Review Summary: Noise rock, but without the 'rock'.
In August 2017, I discontinued one project under which I had been releasing music. As a way of “mourning” the demise of this project, I compiled all the small samples and recordings I made but never quite used into a track. It was a way of flushing out all these unused noises. I released it and called it ‘sound dump’. None of the sounds in the track were ever meant to mesh together harmoniously. I knew that I could never do something like that and call it a real song. No respectable artist can just place noises together randomly and release it under the disguise of a serious album, right?
Psychic Drift, the new album from a very noisy rock group called White Suns, sounds like it did that word-for-word. It is their fourth album, and their last two releases have been widely critically acclaimed, so fans know White Suns is very capable of composing some solid noise rock. For this release, though, they seem to have misplaced the ‘rock’ element. Every minute of this album is made of chopped up samples, tense feedback, extremely distorted growling drones, and haphazardly delivered vocal performances. There are no longer any pummeling drums or wailing guitars. If there are, they’ve been buried so deep into the mix that they’re indiscernible from other sounds. It is noise in the simplest sense of the word.
The way ‘Korea’ begins is a perfect demonstration of how randomly generated this album feels. The first impression
Psychic Drift gives you is a mess of discordant keyboard noises. It fades into electronic shrieks, which in turn gives way to a sloppy rhythm based on hissing tones and decaying bass hits. It’s as if each song could be divided into three or four segments, and each segment has no sounds in common with the one before or after it. Every few minutes, there is a new idea that obliterates its whole section. This makes the whole album sound disappointing and incohesive. Occasionally, a few lines of dystopian lyrics sliver through the cracks and say something irrelevant. Not only does the vocalist’s voice lack a certain harshness and maturity to make it appealing, but every time he speaks up, he doesn’t make sense. He only says a few words at a time, and those short phrases are seldom connected to each other.

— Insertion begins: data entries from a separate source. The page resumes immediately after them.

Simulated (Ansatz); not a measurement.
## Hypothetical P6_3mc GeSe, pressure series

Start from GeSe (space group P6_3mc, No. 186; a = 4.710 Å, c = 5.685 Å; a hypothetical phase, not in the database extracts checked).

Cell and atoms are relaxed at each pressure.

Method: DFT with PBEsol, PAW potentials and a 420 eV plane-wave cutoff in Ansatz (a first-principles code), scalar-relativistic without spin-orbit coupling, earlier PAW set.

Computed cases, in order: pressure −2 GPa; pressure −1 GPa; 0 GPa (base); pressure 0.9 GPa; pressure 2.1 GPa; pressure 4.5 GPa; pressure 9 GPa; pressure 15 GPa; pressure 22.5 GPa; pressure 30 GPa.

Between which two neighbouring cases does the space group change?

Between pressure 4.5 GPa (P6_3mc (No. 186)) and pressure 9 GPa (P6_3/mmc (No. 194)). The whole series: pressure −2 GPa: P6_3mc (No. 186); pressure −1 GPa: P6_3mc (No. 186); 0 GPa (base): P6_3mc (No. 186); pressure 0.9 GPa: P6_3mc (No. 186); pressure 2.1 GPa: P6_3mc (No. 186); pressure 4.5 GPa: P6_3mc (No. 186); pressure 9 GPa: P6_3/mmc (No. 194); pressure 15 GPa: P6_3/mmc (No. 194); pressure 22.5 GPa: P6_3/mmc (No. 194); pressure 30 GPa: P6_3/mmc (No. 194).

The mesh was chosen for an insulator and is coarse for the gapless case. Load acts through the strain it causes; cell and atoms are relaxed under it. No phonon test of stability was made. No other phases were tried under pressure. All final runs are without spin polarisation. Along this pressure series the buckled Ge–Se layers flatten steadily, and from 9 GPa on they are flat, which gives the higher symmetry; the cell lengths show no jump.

For a bit under 40 minutes, White Suns try to fulfill every cliché that a noise album has. The lyrics are somewhat dark, everything is actively conflicted and lathered in several coats of distortion. There’s even a section of the song A Year Without Summer where the vocalist tries to sing over a jumbling rhythm. It doesn’t feel correct, like it’s not supposed to be there. There are some intriguing vocal manipulations around that time, but there is no merit in
Psychic Drift to make it stand out as a good noise album. It’s
bad noise, and with no apparent substance left in them, I’m worried as to where White Suns try to go from here.